The African Union (AU) on Friday refused to act on an international war crimes warrant for the Sudanese president, at a summit that also yielded a deal on the powers of a new regional authority.
The refusal to arrest Sudanese President Omar al-Bashir granted a continent-wide reprieve to a leader accused of war crimes and crimes against humanity in Darfur.
While the measure was backed by Libya and other nations that sympathize with Sudan, the text also voiced Africa’s frustration at the UN Security Council’s failure to consider a request to suspend the warrant for one year, delegates said.
“They are showing to the world community that if you don’t want to listen to the continent, if you don’t want to take into account our proposals … if you don’t want to listen to the continent, as usual, we also are going to act unilaterally,” the top AU official Jean Ping said.
Thirty African nations are party to the treaty that created the International Criminal Court (ICC), but even advocates of the ICC said they sensed a bias by the tribunal’s prosecutor against Africa.
The UN says up to 300,000 people have died and 2.7 million have fled their homes since ethnic minority rebels in Darfur rose up against the Arab-dominated regime in Khartoum in February 2003.
The Sudanese government says 10,000 have been killed.
Rights activists said the AU decision ignored the plight of the victims of the violence.
“This resolution, the result of unprecedented bullying by Libya, puts the AU on the side of a dictator accused of mass murder rather than on the side of his victims,” said Reed Brody, a spokesman for Human Rights Watch.
“But it cannot erase the legal obligations undertaken by the 30 African countries which have ratified the ICC treaty,” he said.
The summit proved contentious from the start as Libyan leader Muammar Qaddafi, the current AU chief hosting the summit in his hometown, extended a surprise invitation to Iranian President Mahmoud Ahmadinejad to address the summit’s opening Wednesday.
Tehran canceled the visit at the last minute without explanation, after it became clear not all the delegates knew about or welcomed his visit.

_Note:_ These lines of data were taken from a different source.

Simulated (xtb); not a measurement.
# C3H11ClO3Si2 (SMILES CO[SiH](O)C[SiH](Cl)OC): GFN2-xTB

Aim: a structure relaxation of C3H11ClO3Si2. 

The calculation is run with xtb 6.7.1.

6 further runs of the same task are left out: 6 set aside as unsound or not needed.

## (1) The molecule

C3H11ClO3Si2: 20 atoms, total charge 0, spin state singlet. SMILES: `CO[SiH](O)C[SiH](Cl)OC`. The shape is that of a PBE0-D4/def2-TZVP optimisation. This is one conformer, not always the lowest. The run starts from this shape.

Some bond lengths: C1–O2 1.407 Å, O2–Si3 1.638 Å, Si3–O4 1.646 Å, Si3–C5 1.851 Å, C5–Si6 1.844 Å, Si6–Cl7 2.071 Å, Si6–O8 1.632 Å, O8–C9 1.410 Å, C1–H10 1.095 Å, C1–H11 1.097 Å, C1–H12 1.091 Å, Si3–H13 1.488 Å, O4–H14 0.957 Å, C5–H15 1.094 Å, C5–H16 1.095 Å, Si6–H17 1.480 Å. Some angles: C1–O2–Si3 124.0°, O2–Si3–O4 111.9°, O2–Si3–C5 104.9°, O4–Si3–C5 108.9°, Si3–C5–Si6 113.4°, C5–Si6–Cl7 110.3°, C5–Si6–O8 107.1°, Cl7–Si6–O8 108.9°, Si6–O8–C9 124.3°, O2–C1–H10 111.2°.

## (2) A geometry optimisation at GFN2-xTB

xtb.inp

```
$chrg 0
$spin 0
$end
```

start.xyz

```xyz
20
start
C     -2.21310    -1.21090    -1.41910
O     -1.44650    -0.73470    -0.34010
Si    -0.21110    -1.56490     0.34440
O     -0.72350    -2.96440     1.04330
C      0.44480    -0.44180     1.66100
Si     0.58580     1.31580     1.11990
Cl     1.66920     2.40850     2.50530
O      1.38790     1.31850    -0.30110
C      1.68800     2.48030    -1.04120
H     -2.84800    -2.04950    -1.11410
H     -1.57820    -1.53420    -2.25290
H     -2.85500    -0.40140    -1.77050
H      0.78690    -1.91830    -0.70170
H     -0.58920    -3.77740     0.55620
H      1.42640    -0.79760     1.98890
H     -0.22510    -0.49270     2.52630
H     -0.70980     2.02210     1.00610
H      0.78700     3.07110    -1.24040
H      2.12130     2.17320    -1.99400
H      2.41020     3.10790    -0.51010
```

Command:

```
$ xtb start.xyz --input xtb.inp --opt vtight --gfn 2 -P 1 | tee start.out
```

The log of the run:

The 24 leaders at the summit then held marathon talks on Thursday night to reach a pre-dawn deal on the powers of a new AU Authority that will be tasked with coordinating defense, foreign relations and trade policies.
Despite relentless pressure from Qaddafi to grant the Authority broad influence over policy, the summit left the new body toothless to act without an explicit mandate from the member states.
Qaddafi had hoped the AU’s new executive authority would mark a major step toward his dreamed “United States of Africa,” but the continent’s biggest economy South Africa, as well as top oil producers Nigeria and Angola, won out with their insistence on a more gradual approach to integration.
“There are some small steps towards consultations and common African policy positions, but those who want to go slowly came out ahead,” said one minister who participated in the talks.
The 53 member states still must ratify the changes, meaning the AU still has a long wait to see the existing AU Commission transformed into the Authority.
The compromise settled the most contentious debate at the summit, which largely overshadowed talks on a raft of conflicts roiling the continent, most dramatically in Somalia, where Islamist insurgents launched an offensive against the internationally backed government nearly two months ago.